Bandwagon Books and You!

I caved into peer pressure once again (see The Starvation Tournament) and started reading E. L. James’ novel “Fifty Shades of Grey,” the book that is a huge hit among millions of women around the country and, by some act of selling souls to the devil, on the New York Times Best-Seller list.

I started it yesterday and only got a few chapters in before my constant eye-rolling made me lose my place in the book. In my opinion, it’s bad writing. The character’s inner monologue is forced and contrived, and her dialog between the other characters doesn’t match her first-person perspective voice.

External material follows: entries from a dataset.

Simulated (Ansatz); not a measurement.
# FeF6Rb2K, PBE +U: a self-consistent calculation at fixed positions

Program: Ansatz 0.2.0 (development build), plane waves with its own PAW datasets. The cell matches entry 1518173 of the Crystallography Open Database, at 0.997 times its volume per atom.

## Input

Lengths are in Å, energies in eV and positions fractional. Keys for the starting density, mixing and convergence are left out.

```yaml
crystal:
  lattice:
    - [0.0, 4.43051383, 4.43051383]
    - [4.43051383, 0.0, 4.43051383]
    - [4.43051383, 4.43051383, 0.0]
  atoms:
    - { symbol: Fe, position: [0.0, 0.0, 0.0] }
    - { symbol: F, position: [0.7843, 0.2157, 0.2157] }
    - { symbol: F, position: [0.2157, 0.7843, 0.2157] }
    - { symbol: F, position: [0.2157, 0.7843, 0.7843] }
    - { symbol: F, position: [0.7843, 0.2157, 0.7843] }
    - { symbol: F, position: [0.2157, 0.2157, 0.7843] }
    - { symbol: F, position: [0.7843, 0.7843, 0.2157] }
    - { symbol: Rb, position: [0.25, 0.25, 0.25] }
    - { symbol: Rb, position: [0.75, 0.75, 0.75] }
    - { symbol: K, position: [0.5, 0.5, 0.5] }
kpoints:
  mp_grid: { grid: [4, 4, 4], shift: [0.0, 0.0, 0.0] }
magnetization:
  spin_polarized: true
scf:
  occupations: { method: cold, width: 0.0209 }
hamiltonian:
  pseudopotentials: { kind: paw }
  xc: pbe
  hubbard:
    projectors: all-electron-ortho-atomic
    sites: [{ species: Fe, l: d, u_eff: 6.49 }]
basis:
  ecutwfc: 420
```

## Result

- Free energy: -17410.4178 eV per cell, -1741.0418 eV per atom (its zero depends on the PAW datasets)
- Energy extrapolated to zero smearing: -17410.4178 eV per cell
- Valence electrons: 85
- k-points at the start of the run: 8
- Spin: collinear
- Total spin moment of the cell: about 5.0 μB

For example: “…given that I foisted on you at the last minute…”
“Crap!”

Foisted? what the fuck does that even mean? And then to use the word “crap” a total of six times in all the 23 pages I’ve read seems…out of place. If you’re going to whip out “smart” words like that, let’s utilize our thesaurus and find synonyms for “crap,” shall we? Cheese and crackers…

I feel like a douche for being so critical of this book. It’s a tawdry romance novel, which the fact I even considered reading it in the first place is nutty, but still. I understand this genre isn’t known for its Pulitzer Prize winning work, but good god. It’s insulting to me.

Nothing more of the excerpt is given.